Past the Midway
This wind moves slowly, hesitantly. Dry grass whispers. Nothing else moving in all this empty country.
When Dante gets to the very bottom of Hell, there is only one way to go on: he has to climb down the body of Satan, who is locked in the ice there. He climbs down and then suddenly he's climbing up. He's gone through. Now he's in Purgatory, at the base of a great mountain. What was down is up, what was up is down.
It's a powerfully imagined moment. Spoiled for me, the first time I read it, by my superimposition of my own civilization's idea of how gravity works. Of course, I thought, at the center of the Earth, supposing there could be a nicely un-pressurized space down there, you'd simply be weightless; all the gravitational forces would balance out. So I completely missed the incredible vertigo of that conception. I don't know whether it's originally Dante's notion, or somebody else's, but the daring of it rivals Newton's. It's actually very similar to Newton's: it's daring to think, "what if 'up' isn't fixed and universal?"
"Midway in my life's journey," begins Dante. Wherever I am in my own, I'm well past that. In the past ten years I've climbed past the Devil's waist. I'm headed for death now. And I'm climbing up, not down.
You can watch the wind, in empty grassland. It's rising now. It swirls and bends the grass in great sweeps and eddies. Roger Ascham wrote about how falling snow makes it possible to see the wind; grass does the same thing.

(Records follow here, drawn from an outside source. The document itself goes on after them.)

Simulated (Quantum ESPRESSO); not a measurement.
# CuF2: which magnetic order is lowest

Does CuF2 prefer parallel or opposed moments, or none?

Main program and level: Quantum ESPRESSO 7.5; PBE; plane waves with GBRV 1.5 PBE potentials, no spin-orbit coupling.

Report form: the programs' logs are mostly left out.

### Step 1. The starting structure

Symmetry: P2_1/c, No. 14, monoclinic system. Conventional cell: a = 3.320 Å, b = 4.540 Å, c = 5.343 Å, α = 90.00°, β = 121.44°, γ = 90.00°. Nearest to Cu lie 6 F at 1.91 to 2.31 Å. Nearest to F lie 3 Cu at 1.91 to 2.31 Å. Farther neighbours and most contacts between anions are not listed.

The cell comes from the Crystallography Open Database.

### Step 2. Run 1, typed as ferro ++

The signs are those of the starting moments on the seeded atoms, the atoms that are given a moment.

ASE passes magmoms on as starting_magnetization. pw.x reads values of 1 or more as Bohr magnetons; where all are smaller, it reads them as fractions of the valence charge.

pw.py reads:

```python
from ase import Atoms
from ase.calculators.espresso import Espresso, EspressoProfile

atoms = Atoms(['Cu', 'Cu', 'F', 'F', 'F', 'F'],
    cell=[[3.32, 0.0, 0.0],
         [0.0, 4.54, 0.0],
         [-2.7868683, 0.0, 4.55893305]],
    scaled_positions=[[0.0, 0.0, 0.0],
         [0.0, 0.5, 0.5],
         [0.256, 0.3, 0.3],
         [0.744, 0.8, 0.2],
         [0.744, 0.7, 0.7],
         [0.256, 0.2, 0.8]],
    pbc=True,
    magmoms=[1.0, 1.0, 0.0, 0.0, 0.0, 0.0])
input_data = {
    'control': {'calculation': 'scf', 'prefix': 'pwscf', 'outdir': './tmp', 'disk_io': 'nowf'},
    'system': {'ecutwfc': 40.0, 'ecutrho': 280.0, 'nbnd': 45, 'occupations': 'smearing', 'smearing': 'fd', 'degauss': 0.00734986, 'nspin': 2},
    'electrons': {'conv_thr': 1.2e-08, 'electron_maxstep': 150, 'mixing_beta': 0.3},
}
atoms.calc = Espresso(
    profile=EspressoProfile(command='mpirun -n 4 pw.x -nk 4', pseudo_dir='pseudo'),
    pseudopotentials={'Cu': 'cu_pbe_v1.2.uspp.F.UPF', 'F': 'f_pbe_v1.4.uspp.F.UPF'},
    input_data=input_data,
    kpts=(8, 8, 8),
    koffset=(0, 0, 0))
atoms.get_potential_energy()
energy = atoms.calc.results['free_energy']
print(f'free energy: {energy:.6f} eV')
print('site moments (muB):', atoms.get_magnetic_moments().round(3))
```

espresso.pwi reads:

Hell is behind me, then. This is a different melancholy, one that doesn't occlude joy. The sadness of wasted time, of the huge weight of mistake and confusion that even this one brief life has accumulated. Memory, the Tibetans say, dies with the body. I'm grateful for that. It doesn't reincarnate. However the Buddha knew about his past lives, it wasn't by memory.
Not exactly raining, but the wind carries a wetness in it. A sting across my face.
Hail to the jewel in the grassland. Fare forward, you who think you are travelling. It's enough.